Flipkart, the top e-commerce site in India by volume, has pushed the central government to pass policies to protect local internet companies from unfair competition by foreign companies willing to lose lots of money. By promoting Indian exports, a top priority of Prime Minister Narendra Modi, Amazon is positioning itself as a good corporate citizen.

The Indian merchants selling on Amazon.com find their local site, Amazon.in, to be a less appealing marketplace. With a per-capita income of $1,600 a year, most Indians are unwilling to pay anything close to the prices that sellers can command in the United States.

Raja Rajan, head of Boston Creative Company in Coimbatore in south India, has done well selling $13 engraved spoons and $60 folded book art on Amazon.com. He recently began selling the spoons on Amazon’s Indian site, too. In the first six days, Mr. Rajan said in a phone interview, he did not have even one sale.
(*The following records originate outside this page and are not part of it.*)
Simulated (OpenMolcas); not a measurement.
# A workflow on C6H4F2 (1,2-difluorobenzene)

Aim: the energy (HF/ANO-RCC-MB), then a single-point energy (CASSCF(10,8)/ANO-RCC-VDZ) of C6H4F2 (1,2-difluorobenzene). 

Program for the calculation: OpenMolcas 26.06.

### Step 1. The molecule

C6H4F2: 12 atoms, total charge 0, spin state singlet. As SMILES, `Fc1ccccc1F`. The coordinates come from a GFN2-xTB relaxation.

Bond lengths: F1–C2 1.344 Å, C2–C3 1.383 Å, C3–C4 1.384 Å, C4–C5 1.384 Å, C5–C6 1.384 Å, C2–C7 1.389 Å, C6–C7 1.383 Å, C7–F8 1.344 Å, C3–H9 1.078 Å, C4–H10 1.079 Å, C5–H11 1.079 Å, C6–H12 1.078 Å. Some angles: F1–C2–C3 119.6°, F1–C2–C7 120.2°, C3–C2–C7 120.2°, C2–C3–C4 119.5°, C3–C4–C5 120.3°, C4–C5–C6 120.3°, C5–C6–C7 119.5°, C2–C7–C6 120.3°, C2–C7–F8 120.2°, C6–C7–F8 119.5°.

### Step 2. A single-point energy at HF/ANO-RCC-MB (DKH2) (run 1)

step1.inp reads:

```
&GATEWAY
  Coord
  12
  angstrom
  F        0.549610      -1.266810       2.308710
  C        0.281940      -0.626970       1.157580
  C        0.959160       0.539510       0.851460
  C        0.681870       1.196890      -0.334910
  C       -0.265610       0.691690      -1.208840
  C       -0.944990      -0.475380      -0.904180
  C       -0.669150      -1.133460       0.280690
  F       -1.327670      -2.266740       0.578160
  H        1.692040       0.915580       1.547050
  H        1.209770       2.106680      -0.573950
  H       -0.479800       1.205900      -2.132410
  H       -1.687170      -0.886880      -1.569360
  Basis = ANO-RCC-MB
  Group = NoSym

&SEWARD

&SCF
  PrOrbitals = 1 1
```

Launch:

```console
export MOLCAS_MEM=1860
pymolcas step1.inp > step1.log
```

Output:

Perhaps that was because Indians know how cheap such spoons are to produce. Mr. Rajan said his profit margin is about $8 a spoon — rich enough to allow him to slash prices on Black Friday and Cyber Monday and see what happens.

“We are going to cut the price in half,” he said. “I just want to try it.”

Correction: November 26, 2017

An earlier version of this article misidentified the company that sells Titan watches on Amazon. It is the Tata Group, not Reliance Industries. It also misstated the number of Indian products on Amazon.com. It is 75 million, not 17 million.